All of the female Democratic state senators walked out of the Georgia Senate on Wednesday to protest bills put forward by the Republican male majority.

The demonstration took place after Republicans passed two bills that opponents have said are part of the GOP's "war on women." The only female Republican senator did not take part in the protest.

State Senate Bill 438, passed by a vote of 33-18, prevents state health plans from paying for abortions. The measure makes no exception even in cases of rape and incest.


"As a state employee, we're going to make this decision for you if you're raped or the victim of incest," state Sen. Doug Stoner (D) argued in objection to the bill.

Democrats also objected to state Senate Bill 460, which would amend a 1999 law that required any "religious employer" to cover contraception. If the new measure become law, any group organized for "religious purposes" would be exempted from covering birth control.

That bill passed by a vote of 38-15.

Bill author Republican state Sen. Josh McKoon said it wasn't clear how his proposal would mesh with the Obama administration's mandate that all health insurance companies cover contraception because the Supreme Court had not weighed in on the constitutionality of the federal government's Affordable Care Act.

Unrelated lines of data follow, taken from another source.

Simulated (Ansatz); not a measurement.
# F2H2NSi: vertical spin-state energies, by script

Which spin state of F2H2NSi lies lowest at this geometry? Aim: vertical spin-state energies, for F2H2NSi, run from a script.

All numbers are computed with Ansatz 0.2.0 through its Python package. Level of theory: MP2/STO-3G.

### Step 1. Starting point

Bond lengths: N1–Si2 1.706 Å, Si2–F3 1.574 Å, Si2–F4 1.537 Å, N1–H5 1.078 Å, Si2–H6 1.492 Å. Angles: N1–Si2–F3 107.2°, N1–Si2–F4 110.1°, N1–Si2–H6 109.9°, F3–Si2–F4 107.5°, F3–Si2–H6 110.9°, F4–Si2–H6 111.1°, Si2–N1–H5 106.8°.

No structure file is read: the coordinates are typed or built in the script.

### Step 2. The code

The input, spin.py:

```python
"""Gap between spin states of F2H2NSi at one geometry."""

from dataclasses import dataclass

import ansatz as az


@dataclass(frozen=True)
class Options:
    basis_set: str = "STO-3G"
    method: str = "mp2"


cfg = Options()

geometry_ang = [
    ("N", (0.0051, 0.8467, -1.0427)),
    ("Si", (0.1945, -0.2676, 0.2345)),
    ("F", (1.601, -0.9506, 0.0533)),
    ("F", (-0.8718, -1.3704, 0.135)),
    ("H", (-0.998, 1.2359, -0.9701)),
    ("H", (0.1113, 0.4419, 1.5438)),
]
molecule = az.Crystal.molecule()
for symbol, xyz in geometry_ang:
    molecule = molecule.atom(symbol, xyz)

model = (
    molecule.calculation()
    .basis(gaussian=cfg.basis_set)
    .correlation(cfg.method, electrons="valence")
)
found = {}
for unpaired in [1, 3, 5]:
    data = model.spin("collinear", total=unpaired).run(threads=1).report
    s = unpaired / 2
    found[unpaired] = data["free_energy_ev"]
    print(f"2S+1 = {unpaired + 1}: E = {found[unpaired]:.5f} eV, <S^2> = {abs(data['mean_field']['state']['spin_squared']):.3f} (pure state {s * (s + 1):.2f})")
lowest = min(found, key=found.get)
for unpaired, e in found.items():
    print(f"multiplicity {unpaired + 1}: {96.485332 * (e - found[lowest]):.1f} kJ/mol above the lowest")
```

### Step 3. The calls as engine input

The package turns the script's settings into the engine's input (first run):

"If the federal government just kind of wholesale takes over health care, and it becomes a single market, and it's not regulated state-by-state, then we will be facing a different situation," he explained. "As long as Georgia is regulating health insurance, we want to provide flexibility for religious employers, particularly when we're asking the federal government to do the same."

Democratic state Sen. Nan Orrock told WXIA that Republicans never had a problem with contraception coverage in the state until the Obama administration tried to standardize benefits throughout the country.

"Here come the right-wing shock troops marching, marching," she said. "And women are on the bull's-eye target."

But McKoon denied that Republicans were waging a "war on women" at all.

"I would say that the war that's being waged is on religious minority in this country that has strong beliefs that are protected by the First Amendment," he asserted.